Global Trade

HARDWOOD PRODUCERS BRACE FOR TARIFFS IN 2025

By Erin Kessler

On the international trade front, many in the forest products industry – hardwood producers in particular – are very concerned about what will happen with export markets as President-Elect Donald Trump takes office later this month. During his election campaign, Trump promised to impose tariffs of at least 60% on Chinese goods, 25% on Canada and Mexico, and 10-20% on other countries.

The last time Trump was in office, he imposed hefty tariffs on Chinese goods. China retaliated with their own tariffs on US hardwood products destined for markets there. A trade war between the United States and China ensued and between 2018 and 2020 retaliatory tariffs had devastating impacts on the industry; export demand plummeted almost overnight. At that time, China was (and still is) our largest export market, taking in about 50% of hardwood grade lumber from the US. Exports to China have since gone down about 50%, according to Dana Cole, executive director of the Hardwood Federation. “The drop-off has continued to today even though tariffs were taken off in 2020,” says Cole. This long-term impact on the hardwood industry and production levels, along with decreased domestic consumption of over the last several years, has put the hardwood industry on a rough road.

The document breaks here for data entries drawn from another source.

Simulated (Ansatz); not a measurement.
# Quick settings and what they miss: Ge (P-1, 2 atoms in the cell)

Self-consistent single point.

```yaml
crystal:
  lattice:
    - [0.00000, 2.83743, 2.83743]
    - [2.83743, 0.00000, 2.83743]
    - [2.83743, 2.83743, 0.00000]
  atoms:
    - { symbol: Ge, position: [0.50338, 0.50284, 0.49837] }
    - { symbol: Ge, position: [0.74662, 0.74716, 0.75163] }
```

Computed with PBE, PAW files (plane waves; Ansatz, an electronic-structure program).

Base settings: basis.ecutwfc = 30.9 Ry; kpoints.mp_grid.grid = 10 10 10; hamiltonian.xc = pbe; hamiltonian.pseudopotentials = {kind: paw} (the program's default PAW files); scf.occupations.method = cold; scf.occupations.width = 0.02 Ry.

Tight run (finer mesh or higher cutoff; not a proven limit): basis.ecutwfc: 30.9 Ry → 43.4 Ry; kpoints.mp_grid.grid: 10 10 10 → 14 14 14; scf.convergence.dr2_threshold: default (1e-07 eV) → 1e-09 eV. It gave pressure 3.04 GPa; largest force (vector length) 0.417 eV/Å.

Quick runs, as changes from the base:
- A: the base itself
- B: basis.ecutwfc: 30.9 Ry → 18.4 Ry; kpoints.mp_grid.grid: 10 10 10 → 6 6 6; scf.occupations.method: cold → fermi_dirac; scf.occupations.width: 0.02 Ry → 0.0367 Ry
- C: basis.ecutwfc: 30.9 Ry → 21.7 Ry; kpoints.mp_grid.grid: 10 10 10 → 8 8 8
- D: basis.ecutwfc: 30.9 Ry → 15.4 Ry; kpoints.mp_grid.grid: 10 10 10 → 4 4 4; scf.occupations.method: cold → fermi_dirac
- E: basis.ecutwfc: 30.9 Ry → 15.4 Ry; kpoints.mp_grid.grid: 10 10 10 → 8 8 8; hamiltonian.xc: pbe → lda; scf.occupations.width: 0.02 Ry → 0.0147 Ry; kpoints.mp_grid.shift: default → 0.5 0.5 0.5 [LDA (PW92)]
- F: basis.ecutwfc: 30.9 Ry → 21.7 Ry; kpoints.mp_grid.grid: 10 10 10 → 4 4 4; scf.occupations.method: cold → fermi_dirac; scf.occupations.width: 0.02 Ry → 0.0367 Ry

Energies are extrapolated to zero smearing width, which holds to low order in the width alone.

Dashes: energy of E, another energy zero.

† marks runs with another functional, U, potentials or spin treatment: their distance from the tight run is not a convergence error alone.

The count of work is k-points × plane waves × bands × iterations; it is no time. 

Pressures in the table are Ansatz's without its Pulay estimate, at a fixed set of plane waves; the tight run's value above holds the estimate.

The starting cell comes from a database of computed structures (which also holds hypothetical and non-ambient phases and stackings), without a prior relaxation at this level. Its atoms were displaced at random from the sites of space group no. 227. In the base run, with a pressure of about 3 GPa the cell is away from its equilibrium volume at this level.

In Pennsylvania – a leading producer and exporter of hardwood lumber according to the Hardwoods Development Council of the state’s Department of Agriculture – many producers would love to see secondary manufacturing return to the US. But that probably isn’t realistic at this point as the US is and will continue to be part of the larger global economy.

Logging contractor Matt Carney likes to have a diverse market for the multiple varieties of species he harvests.

As the owner of a logging company in northeastern Pennsylvania, Matt Carney cuts a lot of hardwood. He has two cut-to-length crews operating for his company, Elite Timber Harvesting, on different logging jobs at any given time, and sends logs to eight or more different markets. “The first time Trump was in office he said he was going to impose tariffs on China, so right away China put a 35% tariff on our oak. And, you know, we were struggling at that point. I was of the hopes that it would drive some manufacturing back to the States… It hasn’t.” Carney reminisces about the days when North Carolina used to be known for its furniture manufacturing and the longest haul was the mill down the road. “Wherever you logged there was a sawmill somewhere within 10 miles or so…” He says he doesn’t know if manufacturing of the previous scale will ever come back to the US. “Begrudgingly I am for the global markets, but in all reality, I would much rather have the secondary manufacturing here.”

Deer Park Lumber, a large hardwood mill in Pennsylvania’s Northern Tier, produces around 50,000 board feet per day, totaling 15 million board feet per year, according to their website. Currently, virtually 50% of their kiln-dried lumber is sent to clients overseas – a majority of those are in China, with a small number of clients in the EU and Vietnam.

On the day of my visit to Deer Park in early December, they were loading their eighth shipping container destined for China by 2 pm. A forklift operator was expertly sliding about 13,000 feet of kiln-dried cherry lumber into the container. “We’re getting ready for Chinese New Year,” says Sales Representative Joe Benko. It normally takes around 45 days for containers to land at Chinese ports. This year, Chinese New Year takes place between January 29 and February 3. “[Our clients] want it to land like February 5th. We are getting lucky right now because we found some slow ships that are going to get there around that time.” Benko says that the arrival of container trucks that week was helping them out, as their warehouse capacity is only 1.5 million feet, and they were already pushing that number.

Deer Park Lumber Sales Manager Joe Benko walks the mill’s lumber yard. The hardwood mill exports around 50% of its grade lumber.

When asked about the incoming administration’s plans to roll out new tariffs, Benko says that they are “keeping an eye on that.” Some of Deer Park’s customers are concerned. “They have been asking for more specific landing dates than they normally ask for after the New Year because they have a feeling tariffs could come into play on, let’s say February 15. Now, they’re kinda guessing, but I think in general the whole industry is nervous about tariffs... Low grade is low but grade lumber [pricing] also isn’t fantastic right now.”

The Hardwood Federation has also been watching closely and is in full preparation mode. The Federation, based in Washington, DC, represents over 30 hardwood trade organizations throughout the country, including the National Hardwood Lumber Association, the National Wood Flooring Association, NELA, and others, and regional and state forest products organizations like the major hardwood producers of New York and Pennsylvania.

Dana Cole of the Hardwood Federation says that the organization and its members are looking forward to seeing what kind of information they can provide to the new administration and to congress about the impacts of the first trade war. “Tariffs can be a powerful tool if used with a scalpel. When they are used like a sledgehammer the impacts are much less predictable and probably much less positive, at least for our sector,” says Cole. “I think the one silver lining in all of this is that we can get ready. We know the lay of the land and we know what will happen if certain policies are put in place and at the very least, we can get out in front of it and sound the warning bell a lot louder than we were able to last time.” Nobody knows what the new Trump administration will ultimately do. Right now, it’s all about educating the new administration about the hardwood industry.